Scenarios for integrating InfoSphere Data Click and InfoSphere BigInsights

You can use InfoSphere® Data Click to integrate large volumes of data in a Hadoop Distributed File System (HDFS) in InfoSphere BigInsights®. InfoSphere BigInsights can then discover and analyze business insights that are hidden in the large volumes of data.

Because InfoSphere Data Click simplifies data movement, you do not have to be an experienced ETL developer to integrate data. Whether you are an analyst, data scientist, or line-of-business user, you can use InfoSphere Data Click to integrate data sets of any size, even into the terabyte or petabyte range.

After the data is copied into the HDFS, you can use InfoSphere BigInsights to derive business value from complex, unstructured information. For example, you can use IBM Big SQL, the IBM SQL interface to InfoSphere BigInsights, to summarize, query, and analyze data. InfoSphere BigInsights supports various scenarios that can help organizations grow by finding value that is hidden in data and data relationships.

Scenario: Augmenting the data warehouse

An international retailer has a traditional data warehouse and wants to augment their business intelligence environment with new unstructured data sources that are only in an HDFS. To run new analytical models, the unstructured information must be combined with data from the traditional data warehouse.

To augment the data warehouse infrastructure, the retailer uses InfoSphere Data Click to copy customer and product information from the warehouse into an HDFS. The retailer then uses the BigSheets tool, which is part of InfoSphere BigInsights, to combine the warehouse data with structured, unstructured, and streaming data from other sources. Now, the retailer can filter and analyze the combined set of data.

By using the self-service integration features of InfoSphere Data Click with InfoSphere BigInsights, the retailer can move and analyze data in hours rather than days or weeks.

Scenario: Using an HDFS as a landing zone

A financial services department receives data from external and internal sources; these sources send the data in different ways and in various formats. To make their processes more efficient, the department wants to use an HDFS as a common storage area, or landing zone, for the data that comes from their internal partners. Unfortunately, their internal partners lack the data integration skills to send data to the HDFS, which creates a roadblock to achieving the new corporate objective.

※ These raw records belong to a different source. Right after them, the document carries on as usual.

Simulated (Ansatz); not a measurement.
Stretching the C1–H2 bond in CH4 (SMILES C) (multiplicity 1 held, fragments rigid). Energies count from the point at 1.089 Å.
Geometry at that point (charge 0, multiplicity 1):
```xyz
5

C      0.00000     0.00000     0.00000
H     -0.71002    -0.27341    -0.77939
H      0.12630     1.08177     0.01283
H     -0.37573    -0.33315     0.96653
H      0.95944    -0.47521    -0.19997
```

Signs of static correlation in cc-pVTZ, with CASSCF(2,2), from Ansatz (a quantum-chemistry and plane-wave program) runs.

The company decides to use InfoSphere Data Click to help the internal partners get their data into the landing zone. Line-of-business users from the marketing, finance, and human resources departments can run InfoSphere Data Click activities to copy data from their data sources to the HDFS. In the HDFS, InfoSphere BigInsights processes can complete detailed analysis on complex sets of data in hours.

The line-of-business users can run InfoSphere Data Click activities on demand, providing current and comprehensive insights into the challenges that are faced by each part of the organization. The combination of InfoSphere Data Click and InfoSphere BigInsights gives the line-of-business users a simple infrastructure and process for both moving data and running analytics on that data.

Scenario: Identify data types to analyze in InfoSphere BigInsights

Data scientists for a large insurance company need to run exploratory statistical models across huge amounts of data. The data scientists want to use InfoSphere BigInsights to analyze large volumes of varied data, but the data is scattered between many different databases and data sources. In addition, the data scientists do not know what kinds of data they have.

The data scientists use the Information Governance Catalog to search the data sources for specific types of data. For example, suppose that some of the data sources are indexed based on meaningful columns such as department, geographical region, and product name. Because the data scientists want to run statistical models on data from the South America geographical region, they search for South America. The Information Governance Catalog shows a list of database tables and other data sources, with an explanation of why the sources are related to the search term.

By browsing the search results, the data scientists identify the data sources that have the data that they want to analyze and the kinds of data in those data sources. The data scientists select the data to analyze and open InfoSphere Data Click directly from the Information Governance Catalog. When InfoSphere Data Click opens, the sources that were selected in the catalog are already selected in InfoSphere Data Click. The data scientists can use InfoSphere Data Click to copy the data to an HDFS and use InfoSphere BigInsights to analyze the data.